Wild blueberries grow in marshy woodlands all over Norway. You can usually tell when you’re close to a blueberry patch because the sweet smell tickles the tip of your nose. Norwegian brown bears love eating blueberries and so do the native woodland birds. It was by a lake up in Alta that I discovered my first Norwegian blueberry. Moose and I were bush-walking when he bent down and picked a berry and ate it. I gasped ‘Don’t eat that!’. ‘Why?’, he said. ‘Because it might kill you!’ (I had grown up with an ‘Aussie-sense’ of danger that everything in the bush can kill you or at least leave you brutally maimed.) Moose laughed at me, ‘It’s just a blueberry’. He picked one for me. Oh boy – a trust exercise (we had only been married for three months). It took me a moment but I managed to eat my first wild blueberry – straight off the bush, in the wild! Since then, I hang out for blueberry season every year.
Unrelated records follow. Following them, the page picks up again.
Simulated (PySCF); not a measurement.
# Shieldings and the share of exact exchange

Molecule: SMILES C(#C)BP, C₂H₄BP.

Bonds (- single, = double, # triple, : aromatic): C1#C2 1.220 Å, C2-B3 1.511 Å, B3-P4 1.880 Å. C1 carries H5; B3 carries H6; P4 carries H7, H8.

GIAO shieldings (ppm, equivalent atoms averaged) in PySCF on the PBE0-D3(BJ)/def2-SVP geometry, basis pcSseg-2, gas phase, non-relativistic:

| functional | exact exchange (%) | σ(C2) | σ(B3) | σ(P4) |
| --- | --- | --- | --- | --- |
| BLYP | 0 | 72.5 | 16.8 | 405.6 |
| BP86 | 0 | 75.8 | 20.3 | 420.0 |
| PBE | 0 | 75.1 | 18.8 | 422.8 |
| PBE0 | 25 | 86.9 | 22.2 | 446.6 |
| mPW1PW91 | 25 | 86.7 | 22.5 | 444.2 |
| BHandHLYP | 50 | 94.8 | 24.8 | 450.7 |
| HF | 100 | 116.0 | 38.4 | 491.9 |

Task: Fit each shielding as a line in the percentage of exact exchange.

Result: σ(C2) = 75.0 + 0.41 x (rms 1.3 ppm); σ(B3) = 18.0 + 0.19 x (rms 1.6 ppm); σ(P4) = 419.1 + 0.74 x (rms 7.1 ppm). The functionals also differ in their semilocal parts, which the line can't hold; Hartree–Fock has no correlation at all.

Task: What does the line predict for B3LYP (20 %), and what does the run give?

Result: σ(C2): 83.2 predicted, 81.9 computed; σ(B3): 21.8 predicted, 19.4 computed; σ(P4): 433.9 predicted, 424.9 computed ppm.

Blueberry season is generally in late August in Tromsø but earlier in the south. The size and quality of the blueberry depends on the summer season. If it is a hot summer the berries can grow big and ripen quickly but if the summer is cold then the berries are smaller and take longer to ripen. Picking blueberries is one of our family traditions (two years running now). The first year we just used our hands to pick and they turned completely purple! So this year we decided to use a berry-picker and cleaning tray. Even though you can pick more berries you also prune the bush so it takes longer cleaning and sorting. (I think I prefer hand-picking as you are more selective and it’s easier for the squished ones to find your mouth.)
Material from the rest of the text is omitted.